10 minutes ago, KungFuFerret said:This assumes the only time you are hit is when you take damage. But a lot of game systems, this one included, illustrate that the actual results of the dice roll can be a lot of stuff. Just because I "miss" on an attack, doesn't mean I didn't ever hit my target in our flurry of attacks. It just means none of them actually amounted to anything. Some would say "Well that's just soak, or damage reduction" if we're talking about D&D, but other schools of thought say it's kind of both. That if the armor doesn't actually provide soak or damage reduction (which most of them don't in game design)
So it's not unreasonable, based on the way armor is usually designed in games, to say that it's not preventing you from being hit so much, it's just making the hits you are taking, far less likely to actually hurt you. The idea of a "hit" being when your body actually takes damage.
Actually, no. It assumes that getting hit does not always equate to taking damage. That's what armor is for, absorbing the damage. That does not mean you can't be knocked down from a hit even if you don't take any actual damage. Systems like D&D and SAGA assume that a hit equals damage, when it doesn't. A hit simply means that the blow made solid contact, not that it necessarily penetrated the armor.

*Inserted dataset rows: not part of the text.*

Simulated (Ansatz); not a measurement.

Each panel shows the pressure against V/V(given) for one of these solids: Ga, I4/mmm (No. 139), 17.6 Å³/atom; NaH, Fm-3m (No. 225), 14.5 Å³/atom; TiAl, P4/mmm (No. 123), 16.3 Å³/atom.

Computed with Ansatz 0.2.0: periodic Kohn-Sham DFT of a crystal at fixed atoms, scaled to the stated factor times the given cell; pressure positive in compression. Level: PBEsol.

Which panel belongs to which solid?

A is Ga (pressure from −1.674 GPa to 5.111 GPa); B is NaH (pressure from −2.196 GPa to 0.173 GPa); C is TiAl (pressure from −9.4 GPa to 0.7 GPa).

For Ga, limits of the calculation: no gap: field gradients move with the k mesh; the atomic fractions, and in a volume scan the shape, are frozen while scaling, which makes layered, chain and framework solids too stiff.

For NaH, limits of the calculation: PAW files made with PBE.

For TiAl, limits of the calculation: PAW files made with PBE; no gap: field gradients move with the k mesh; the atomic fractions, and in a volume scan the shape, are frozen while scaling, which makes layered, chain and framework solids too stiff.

4 minutes ago, Darzil said:There are certainly armors that use shape to deflect blows, which it could be argued provide defence. And shields make sense if they deflect rather than absorb hits. Could have armor that is ablative, and degrades whilst providing soak. Otherwise, just providing soak makes sense.
If anything, I think the biggest issue is not what the armor provides, but the lack if information it provides on why.
(Neglecting the confusion on stacking, of course)
Even being "deflected", the blow made solid contact. Thus, it's a hit. Any time a blow makes contact, you've been "hit". Whether it has been deflected or not is irrelevant. The only way something is a "miss" is if it does not make contact at all.